Well, there are different strength of requirements here.  We simply
can't proceed without an IPv4 address here: if we tried we'd either
NULL pointer dereference from inany_v4() or we'd take a garbage chunk
out of an IPv6 address.

For the IPv6 case, if the address are v4 it means we'll send ICMPv6
packets with IPv4 mapped addresses in them.  That's kinda weird, but
not necessarily wrong.

> 
> > 
> > [snip]
> > > > diff --git a/icmp_flow.h b/icmp_flow.h
> > > > index 5a2eed9..f053211 100644
> > > > --- a/icmp_flow.h
> > > > +++ b/icmp_flow.h
> > > > @@ -22,7 +22,6 @@ struct icmp_ping_flow {
> > > >  	int seq;
> > > >  	int sock;
> > > >  	time_t ts;
> > > > -	uint16_t id;  
> > > 
> > > Nit: drop 'id' from struct comment.  
> > 
> > Fixed, thanks.
> > 
> 

-- 
David Gibson			| I'll have my music baroque, and my code
david AT gibson.dropbear.id.au	| minimalist, thank you.  NOT _the_ _other_
				| _way_ _around_!
http://www.ozlabs.org/~dgibson

[-- Attachment #2: signature.asc --]
[-- Type: application/pgp-signature, Size: 833 bytes --]

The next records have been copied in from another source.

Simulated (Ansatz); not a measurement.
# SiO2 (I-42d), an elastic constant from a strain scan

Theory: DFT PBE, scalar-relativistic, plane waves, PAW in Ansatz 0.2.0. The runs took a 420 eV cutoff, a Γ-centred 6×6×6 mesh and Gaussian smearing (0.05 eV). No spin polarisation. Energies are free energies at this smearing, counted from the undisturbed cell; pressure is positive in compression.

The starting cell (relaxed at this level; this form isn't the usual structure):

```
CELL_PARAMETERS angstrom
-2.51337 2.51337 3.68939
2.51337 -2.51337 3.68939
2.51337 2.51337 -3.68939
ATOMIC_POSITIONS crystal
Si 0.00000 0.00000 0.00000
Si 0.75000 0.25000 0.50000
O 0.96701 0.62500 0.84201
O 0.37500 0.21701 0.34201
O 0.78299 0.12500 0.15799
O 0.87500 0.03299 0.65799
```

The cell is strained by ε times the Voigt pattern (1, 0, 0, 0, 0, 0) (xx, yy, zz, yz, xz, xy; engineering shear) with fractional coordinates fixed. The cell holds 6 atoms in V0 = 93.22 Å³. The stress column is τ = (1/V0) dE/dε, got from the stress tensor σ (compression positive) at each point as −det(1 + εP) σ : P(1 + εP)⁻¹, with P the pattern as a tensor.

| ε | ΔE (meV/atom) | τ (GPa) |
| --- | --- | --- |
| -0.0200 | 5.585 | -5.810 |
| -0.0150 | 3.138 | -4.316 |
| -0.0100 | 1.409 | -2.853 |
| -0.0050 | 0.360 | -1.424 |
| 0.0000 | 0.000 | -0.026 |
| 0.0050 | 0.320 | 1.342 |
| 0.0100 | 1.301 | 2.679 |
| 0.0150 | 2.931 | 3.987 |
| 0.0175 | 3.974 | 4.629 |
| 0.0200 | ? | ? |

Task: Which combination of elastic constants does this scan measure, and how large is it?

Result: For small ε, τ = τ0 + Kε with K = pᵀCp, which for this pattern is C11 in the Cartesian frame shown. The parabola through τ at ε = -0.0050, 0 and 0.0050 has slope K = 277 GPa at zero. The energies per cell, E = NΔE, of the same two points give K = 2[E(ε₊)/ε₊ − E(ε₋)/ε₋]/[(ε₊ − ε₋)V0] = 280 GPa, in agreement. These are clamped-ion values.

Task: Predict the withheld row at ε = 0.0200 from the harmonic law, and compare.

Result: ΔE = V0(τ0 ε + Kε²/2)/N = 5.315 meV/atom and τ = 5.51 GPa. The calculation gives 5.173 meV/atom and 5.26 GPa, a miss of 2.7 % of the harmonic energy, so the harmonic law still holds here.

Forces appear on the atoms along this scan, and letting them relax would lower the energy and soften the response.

^ permalink raw reply	[flat|nested] 28+ messages in thread

* Re: [PATCH v5 18/19] flow, tcp: Flow based NAT and port forwarding for TCP
       [not found]   ` <20240518001345.2d127b09@elisabeth>
@ 2024-05-20  5:44     ` David Gibson
  0 siblings, 0 replies; 28+ messages in thread
From: David Gibson @ 2024-05-20  5:44 UTC (permalink / raw)
  To: Stefano Brivio; +Cc: passt-dev

[-- Attachment #1: Type: text/plain, Size: 10562 bytes --]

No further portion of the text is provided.